Following the discovery of another large money laundering operation in Costa Rica this week, the country’s public security minister said that investigations were proof that the system “works.”

On Thursday, agents from the Judicial Investigation Police raided four locations in San José as part of a money laundering case involving a Costa Rican lawyer and a Venezuelan national. Authorities froze $15.5 million in suspicious transfers. There were no arrests.

Public Security Minister Mario Zamora said that this latest bust shows that Costa Rica has the means and the political will to investigate and prosecute financial crime.

News of this latest investigation comes on the heels of an arrest in the biggest money-laundering operation in history smashed by Costa Rican and United States authorities. Last May, Arthur Budovsky Belanchuk, a Costa Rican citizen, was arrested at Madrid’s Barajas International Airport in connection with the illicit network that funneled $6 billion from illegal sources into 16 countries via a money wiring service called Liberty Reserve.

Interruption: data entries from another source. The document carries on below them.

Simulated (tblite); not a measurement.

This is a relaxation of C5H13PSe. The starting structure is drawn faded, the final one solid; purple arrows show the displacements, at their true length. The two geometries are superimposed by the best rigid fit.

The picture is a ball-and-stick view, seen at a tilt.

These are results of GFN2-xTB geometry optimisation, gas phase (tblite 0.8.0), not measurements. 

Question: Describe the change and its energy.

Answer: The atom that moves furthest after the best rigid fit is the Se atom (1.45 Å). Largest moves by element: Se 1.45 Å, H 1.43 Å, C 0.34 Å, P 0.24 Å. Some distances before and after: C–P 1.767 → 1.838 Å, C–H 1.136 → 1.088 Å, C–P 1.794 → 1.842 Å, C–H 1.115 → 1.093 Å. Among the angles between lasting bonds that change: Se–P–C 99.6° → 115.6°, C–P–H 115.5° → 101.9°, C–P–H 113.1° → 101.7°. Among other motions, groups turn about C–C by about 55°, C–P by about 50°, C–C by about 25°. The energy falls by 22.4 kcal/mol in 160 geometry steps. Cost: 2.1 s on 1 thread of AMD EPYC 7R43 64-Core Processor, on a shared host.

Costa Rica’s lax regulation of online businesses attracts groups from around the world to set up Internet gambling and other more notorious operations in the country, reported The Associated Press in Salon.

Zamora pushed back against the characterization of Costa Rica as a “paradise” for money laundering, noting that only $100 million of the $6 billion laundered through Liberty passed through Costa Rica.

“The drug trafficking phenomenon and its generation of profits is present in the region and established in the banking system and illicit networks. This is part of the challenge facing our country,” Zamora said.